The Buzz

TheChat: Is Ben Carson fading, fading, fading away?


Good morning.

▪ “Unfortunately, Paris happened. San Bernardino happened. Somehow the narrative has been projected that if you’re soft-spoken and mild-mannered, there is no way you can deal with terrorism, with national security, that you’re not a strong person.” — GOP presidential candidate Ben Carson explaining why he’s fading in the polls.

Carson appeared adrift in an interview with The Washington Post. At one point, he said his staff had let him down and that a shakeup was imminent. But then he walked back those comments after The Post reported his comments. Is he the next Michelle Bachmann or Herman Cain? Maybe.

▪ “That’s something I understood that at the time, and Senator Blunt did not.” — Democrat Jason Kander, a candidate for the U.S. Senate in Missouri, calling the Iraq War a mistake.

Kander, Missouri’s secretary of state, described the war as “a huge strategic error” and said the GOP presidential candidates agree. (link via

▪ “They want to hit a home run, but are going to have to take some singles.” — Ron Leone, executive director of the Missouri Petroleum Marketers & Convenience Store Association, talking about the Missouri Department of Transportation, which faces huge funding shortages, but is showing interest in supporting incremental tax increases to solve its problems.

The association is backing higher taxes on cigarettes and tobacco for the first time and initially wanted the money to go to the state general fund. Now it’s switching gears and wants the $100 million the tax increases would generate to go to fixing roads and bridges. That amount wouldn’t solve MoDOT’s funding crisis, but would move the situation along.

▪ “The Kansas Labor Force Awakens.” — Kansas Gov. Sam Brownback’s office tweeting about the record number of people employed in the state.

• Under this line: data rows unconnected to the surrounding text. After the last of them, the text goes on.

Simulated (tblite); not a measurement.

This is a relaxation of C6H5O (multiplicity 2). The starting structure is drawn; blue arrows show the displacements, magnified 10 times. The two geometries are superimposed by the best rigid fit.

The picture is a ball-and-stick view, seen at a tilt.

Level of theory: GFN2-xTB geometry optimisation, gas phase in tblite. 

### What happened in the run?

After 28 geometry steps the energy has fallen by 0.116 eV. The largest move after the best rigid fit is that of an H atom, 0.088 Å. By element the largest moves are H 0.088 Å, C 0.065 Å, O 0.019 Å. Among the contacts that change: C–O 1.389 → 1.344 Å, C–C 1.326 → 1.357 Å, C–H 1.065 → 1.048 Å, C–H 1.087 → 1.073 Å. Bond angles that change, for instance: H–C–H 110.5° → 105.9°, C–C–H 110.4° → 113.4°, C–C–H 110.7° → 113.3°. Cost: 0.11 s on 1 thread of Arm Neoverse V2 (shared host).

Brownback’s office pointed to the 1.4 million people who have jobs and borrowed a line from the new “Star Wars” movie to make a point that the state economy is cooking. Critics, though, point to other issues, including lower-than-expected tax revenue and job growth. The debate over Brownback’s 2012 business tax cuts continues amid signs that lawmakers don’t want to deal with taxes again this session, which falls during an election year.